I've been unfortunate to have come accross alot of malformed XML.
I cannot get the correct regex to remove 2 spaces inside the attribute/key.
My current regex also checks to see if there is a valid "=" attribute.
XML attributes have to have a value or / and just one key.
for example
<ImValid></ImValid>
<Im not Valid></Im not Valid>
<ImValid with="somthing"></ImValid>
Here is my malformed XML:
<Addresses>
<Address>
<Delivery id>123123</Delivery id>
<Delivery Code Id>123123</Delivery Code Id>
<Full Name>Agent Smith</Full Name>
</Address>
<Address>
<Delivery id>12322123</Delivery id>
<Delivery Code Id>12zz3123</Delivery Code Id>
<Full Name>Mr Anderson</Full Name>
</Address>
<Addresses>
I'm trying to repair it using regex.
AstringVar => Regex.Replace(AstringVar , @"(?=<[^=]+?>)(?=</?\w+\s+\w+)(<.*?)(\s+)(.*?>)", @"$1$3", RegexOptions.CultureInvariant | RegexOptions.IgnoreCase)
This Will Change This
<Full Name>Mr Anderson</Full Name>
This
<FullName>Mr Anderson</FullName>
Improving .. But also missing the last space..

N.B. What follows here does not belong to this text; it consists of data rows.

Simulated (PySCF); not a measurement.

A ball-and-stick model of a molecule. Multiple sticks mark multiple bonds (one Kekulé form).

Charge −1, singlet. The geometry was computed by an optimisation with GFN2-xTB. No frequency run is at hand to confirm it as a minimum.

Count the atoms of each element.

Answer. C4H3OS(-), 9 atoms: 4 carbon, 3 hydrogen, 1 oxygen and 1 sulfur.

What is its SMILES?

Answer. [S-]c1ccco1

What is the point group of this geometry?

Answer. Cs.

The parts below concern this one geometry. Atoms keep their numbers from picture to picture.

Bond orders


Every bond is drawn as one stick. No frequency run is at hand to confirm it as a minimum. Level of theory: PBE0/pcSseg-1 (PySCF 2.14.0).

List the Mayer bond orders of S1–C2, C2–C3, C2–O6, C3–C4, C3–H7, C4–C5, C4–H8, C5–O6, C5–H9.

<DeliveryCode Id>12zz3123</DeliveryCode Id>
Ok...i could run it twice ... but.. that seems ugly... how would I be able to get both 1 space and 2 spaces whilst also avoiding the values Thanks to any regex heros who can help ...!
Here it is on regex101https://regex101.com/r/dVs51I/3
Looking at your pattern, you want to:
<[^=]+?>
Make sure that there is no =
between <...>
(?=</?\w+\s+\w+)
Make sure that the first char is a word char after <
or </
and that there is at least a whitespace char and a second word character(<.*?)(\s+)(.*?>)
Match 1 or more whitespace chars between <...>
The issue here is that (<.*?)(\s+)(.*?>)
will have only a single match.
Also when you have <test ></test >
you will not match the last space as there is only a single word.
Note that this is for the given examples and is not fool proof to the versatility of xml.
Using C# you can make use of an infinite quantifier in a lookbehind assertion to get multiple matches.
(?<=</?\s*\w[^<>=]*)\s+(?=[^=<>]*>)
The pattern matches:
(?<=
Positive lookbehind, assert that to the left is
</?
Match either <
or </
\s*\w
Match optional whitespace chars followed by a single word char[^<>=]*
Optionally repeat matching any character except <
>
=
)
Close the lookbehind assertion\s+
Match 1 or more whitespace characters(?=
Positive lookahead, assert that to the right is
[^=<>]*
Optionally repeat matching any character except <
>
=
>)
Match >
See a C# regex demo.